Fix and Forget.
Wednesday, August 18, 2021
Conflicted in Bug Reporting
In 1999 I was working on writing a research paper on bug reporting systems. I was motivated by the fact that the very first project I started my career on (Microsoft) did the bug reporting tooling so well compared to anything and everything I had seen since and their tool was not made available for the public. It still isn't.
With a lot of digging into published material, I found one thesis work that included public descriptions of what they had, but it was limited. Thus I read through a vast amount of literature on the topic otherwise and learned bug classification was academia's pet.
I never finished the research paper, but everything I learned in the process has paved my way to figuring things our in projects ever since. And with another 22 years into really looking at it and thinking of it, I have come to disagree with my past self.
The current target state for bug reporting that I aspire to lead teams into is based on a simple principle:
I want us to be in a state where bug reporting (and backlogs in general) are no longer necessary. I want us to have so few bugs that we don't need to track them. When we see a bug, we fix the bug and improve our test automation and other ways of building products across various layers enough to believe that if the problem would re-emerge, we'd catch it.
With a lot of thought and practice, I have become pretty good at getting to places where we have zero bugs on our backlogs, and as new ones emerge, we invest in the fix over the endless rounds of prioritizing and wasted effort that tracking and prioritizing creates.
At this point of my career, I consider the efforts to classify organizations internally discovered bugs something we should not do. We don't need the report, we need the fix. We don't need the classification, we need the retrospective actions that allow us to forget the detail while remembering the competence, approach and tooling we put in place.

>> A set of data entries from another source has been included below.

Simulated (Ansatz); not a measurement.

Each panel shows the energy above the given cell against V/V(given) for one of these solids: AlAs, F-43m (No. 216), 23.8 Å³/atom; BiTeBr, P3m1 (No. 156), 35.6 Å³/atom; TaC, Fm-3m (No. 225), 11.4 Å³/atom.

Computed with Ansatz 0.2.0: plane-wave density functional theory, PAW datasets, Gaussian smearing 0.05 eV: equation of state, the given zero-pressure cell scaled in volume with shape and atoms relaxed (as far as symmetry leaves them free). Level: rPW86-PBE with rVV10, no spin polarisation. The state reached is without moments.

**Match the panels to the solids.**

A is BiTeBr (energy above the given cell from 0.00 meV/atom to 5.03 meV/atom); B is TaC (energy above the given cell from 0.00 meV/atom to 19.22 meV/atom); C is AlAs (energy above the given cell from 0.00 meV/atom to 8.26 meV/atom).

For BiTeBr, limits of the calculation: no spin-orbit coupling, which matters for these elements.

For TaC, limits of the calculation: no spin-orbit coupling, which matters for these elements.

At this point of my career, the ideas that I used to promote in 1999 with bug reporting database and detailed classifications for "improvement metrics" I would consider a leap back in time and a reason of choosing something else to do with the little time I have available and under my control.
I think in terms of opportunity cost - it is not sufficient that something can be done and is somewhat useful when done. I search for choosing the work to do that includes ideas about other work that could be done in the same time if this was not done.
Instead of reporting, reading and prioritizing a bug, we could fix the bug.
Instead of clarifying priorities by a committee, the committee could teach developers to make priority decisions on fixes.
Instead of reporting bugs at all from internal work, introduce "unfinished work" for internal bugs
Instead of expecting large numbers of bugs to manage, close every bug within days or weeks with a fix or decision.
Instead of warehousing bugs, decide and act on your decisions.